RFR(S): 8228960: [TESTBUG] containers/docker/TestJcmdWithSideCar.java: jcmd reports main class as 'Unknown'
mikhailo.seledtsov at oracle.com
mikhailo.seledtsov at oracle.com
Mon Aug 26 19:32:36 UTC 2019
Hi David,
Thank you for review.
On 8/26/19 12:57 AM, David Holmes wrote:
> Hi Misha,
>
> On 24/08/2019 3:21 am, mikhailo.seledtsov at oracle.com wrote:
>> Finally got some time to work on this issue.

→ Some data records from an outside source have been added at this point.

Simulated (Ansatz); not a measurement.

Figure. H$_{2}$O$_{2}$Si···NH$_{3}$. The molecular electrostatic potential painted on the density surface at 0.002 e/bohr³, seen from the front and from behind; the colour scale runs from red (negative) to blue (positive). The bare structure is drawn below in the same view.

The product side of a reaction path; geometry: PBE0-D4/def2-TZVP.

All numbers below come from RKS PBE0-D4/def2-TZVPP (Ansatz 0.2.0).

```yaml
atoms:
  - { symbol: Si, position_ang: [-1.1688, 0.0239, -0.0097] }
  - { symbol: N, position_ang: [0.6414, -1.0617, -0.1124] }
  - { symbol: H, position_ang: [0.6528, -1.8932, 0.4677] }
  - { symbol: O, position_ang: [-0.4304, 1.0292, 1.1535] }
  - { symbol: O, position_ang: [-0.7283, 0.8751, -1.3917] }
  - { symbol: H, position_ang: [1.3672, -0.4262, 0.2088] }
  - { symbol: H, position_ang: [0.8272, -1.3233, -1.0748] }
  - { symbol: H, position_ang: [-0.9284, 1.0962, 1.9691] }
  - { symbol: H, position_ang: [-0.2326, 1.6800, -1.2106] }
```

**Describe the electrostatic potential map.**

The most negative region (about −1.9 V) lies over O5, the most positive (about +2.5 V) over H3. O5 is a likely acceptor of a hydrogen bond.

>> Since I have encountered problem using files for passing messages
>> between a container and a test driver (due to permissions), I looked
>> for alternative solutions. I am using the output of a container
>> process to signal when the main method has started, and it works.
>> This simplifies things quite a bit as well.
>>
>> Normally, we use OutputAnalyzer test utility to collect the whole
>> output once the process has completed, and then analyze the resulting
>> output for "contains some string", match, etc. However,
>> testutils/ProcessTools provides an API to consume the output as it is
>> produced. I am using this API to detect when the main() method of the
>> container has started.
>
> That seems reasonable. Do we want to make the following change to
> minimise unneeded output processing:
>
> private Consumer<String> outputConsumer = s -> {
> ! if (!mainMethodStarted &&
> s.contains(EventGeneratorLoop.MAIN_METHOD_STARTED)) {
> System.out.println("MainContainer: setting
> mainMethodStarted");
> mainMethodStarted = true;
> }
> };
Thank you for the suggestion. I will update the code accordingly.
>
>> Updated webrev:
>> http://cr.openjdk.java.net/~mseledtsov/8228960.02/
>
> Otherwise looks okay. Hopefully those other test cases will be enabled
> in the not too distant future.
I hope so as well.
Thank you,
Misha
>
> Thanks,
> David
> -----
>
>>
>> Testing:
>>
>> Ran the test on Linux-x64, various multiple nodes in a test
>> cluster 50 times - All PASS
>>
>>
>> Thank you,
>>
>> Misha
>>
>> On 8/13/19 2:05 PM, Bob Vandette wrote:
>>>
>>>> On Aug 13, 2019, at 3:28 PM, mikhailo.seledtsov at oracle.com wrote:
>>>>
>>>>
>>>> On 8/13/19 12:06 PM, Bob Vandette wrote:
>>>>>> On Aug 13, 2019, at 2:57 PM, mikhailo.seledtsov at oracle.com wrote:
>>>>>>
>>>>>> Hi Bob,
>>>>>>
>>>>>> The workdir (JTwork/scratch) is created with the "test user"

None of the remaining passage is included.